SAA left in limbo as Telkom sale is canned
Company withdraws cautionary notice Airline has asked for R13bn over three years
With less than two weeks to go before Finance Minister Malusi Gigaba tables the medium-term budget policy statement in Parliament, the government has abandoned its plans to sell its shares in Telkom, leading to questions on how it will raise the funds needed for South African Airways (SAA).
The Treasury has committed to funding state-owned enterprises in a deficit-neutral way to contain their burgeoning debt, which is listed among the top risks to government finances by credit-ratings agencies.
The government had indicated that it was considering a sale of its 39% stake in Telkom, valued at about R13bn, to repay lenders and provide urgently needed working capital.
On Thursday, Telkom withdrew its cautionary notice, saying that it was “not aware of any current decision taken by the government with regard to its shareholding”.
Treasury spokesman Mayihlome Tshwete said the Telkom sale was no longer the preferred option and that others were being explored. “There is a plan and it is going to be announced fully in the medium-term budget statement. The plan is far advanced and has been discussed with the president and a presidential committee of a small group of ministers.”
The statement will be tabled on October 25 and will be scrutinised for signs of continuity or deviation from the fiscal consolidation path, outlined by former finance minister Pravin Gordhan in February.

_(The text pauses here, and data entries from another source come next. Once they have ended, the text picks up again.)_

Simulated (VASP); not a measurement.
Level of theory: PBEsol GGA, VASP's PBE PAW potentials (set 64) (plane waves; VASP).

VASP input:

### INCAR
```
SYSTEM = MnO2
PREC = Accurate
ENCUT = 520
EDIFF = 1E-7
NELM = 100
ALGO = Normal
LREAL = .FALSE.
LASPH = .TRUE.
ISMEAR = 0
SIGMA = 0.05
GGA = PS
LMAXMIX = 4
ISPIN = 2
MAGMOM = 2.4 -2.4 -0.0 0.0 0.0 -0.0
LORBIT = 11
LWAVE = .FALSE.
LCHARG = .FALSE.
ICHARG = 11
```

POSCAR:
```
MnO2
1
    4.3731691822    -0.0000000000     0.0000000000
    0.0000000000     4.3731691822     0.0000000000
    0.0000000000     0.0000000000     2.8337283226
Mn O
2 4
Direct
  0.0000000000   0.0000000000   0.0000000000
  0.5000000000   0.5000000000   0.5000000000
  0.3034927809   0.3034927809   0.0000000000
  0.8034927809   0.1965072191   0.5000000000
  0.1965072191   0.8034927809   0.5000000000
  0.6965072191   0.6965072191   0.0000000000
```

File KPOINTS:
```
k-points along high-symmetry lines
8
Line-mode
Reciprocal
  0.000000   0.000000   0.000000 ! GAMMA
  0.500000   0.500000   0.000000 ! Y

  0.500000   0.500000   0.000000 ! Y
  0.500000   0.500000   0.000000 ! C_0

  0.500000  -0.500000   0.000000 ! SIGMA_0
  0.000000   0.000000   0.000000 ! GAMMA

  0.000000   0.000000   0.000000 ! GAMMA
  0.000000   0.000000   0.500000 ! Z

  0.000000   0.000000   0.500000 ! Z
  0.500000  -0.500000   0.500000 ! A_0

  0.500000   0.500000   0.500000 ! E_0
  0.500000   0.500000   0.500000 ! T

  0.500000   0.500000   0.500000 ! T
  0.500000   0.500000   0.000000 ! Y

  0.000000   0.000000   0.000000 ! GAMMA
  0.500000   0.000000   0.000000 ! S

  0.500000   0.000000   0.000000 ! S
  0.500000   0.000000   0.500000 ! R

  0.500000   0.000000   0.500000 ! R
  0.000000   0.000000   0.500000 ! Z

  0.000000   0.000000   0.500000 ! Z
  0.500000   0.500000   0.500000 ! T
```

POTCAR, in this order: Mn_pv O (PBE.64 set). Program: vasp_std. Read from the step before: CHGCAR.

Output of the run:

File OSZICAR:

The Treasury is already under enormous pressure to stick to February’s expenditure ceiling and budget deficit target due to an expected R40bn revenue shortfall.
Argon economist Thabi Leoka said “the reality is that the deficit could widen, given the R40bn to R50bn projected revenue shortfall. We are all waiting to see what will happen and if there will be slippage [on the deficit] over the next three years. If so, a ratings downgrade could come sooner than expected.”
SAA has asked for a R13bn recapitalisation over three years. It received R2.2bn at the end of June, when the government stepped in to repay Citibank
R2.2bn and a further R3bn at the end of September to repay other lenders and provide working capital. In the interim, the funds have been borrowed from the National Revenue Fund and it was expected that the Telkom sale would fill this gap.
Leoka said there was the additional concern now of “how to patch up the National Revenue Fund”.
It is unclear why the Treasury decided not to go ahead with the sale. Tshwete said Telkom was an asset that generated dividends for the government and it had been decided to explore other options first. However, it is also speculated that the Public Investment Corporation’s (PIC’s) reluctance to buy the full stake put paid to the transaction.
PIC CEO Dan Matjila indicated in September that while it would participate in the purchase, it was unable to buy more than 3% as its client mandates prevented it from taking more than a 15% exposure in any one stock. It already holds 11.9%.
DA MP Alf Lees said Telkom’s announcement did not come as a surprise because it appeared that the finance ministry was working on the assumption that it could compel the PIC to buy the shares. Recent events, though, showed Matjila “isn’t such a walkover and now they are in a difficult position”, he said. Matjila has been under pressure over unfounded allegations about his conduct, which he believes are intended to force him out of the PIC.
Mergence Investment Managers portfolio manager Peter Takaendesa said Telkom’s announcement did not remove the concern in the market that the government could offload its stake at any time through a discounted book build or another mechanism that could give investors the opportunity to buy the shares cheaper.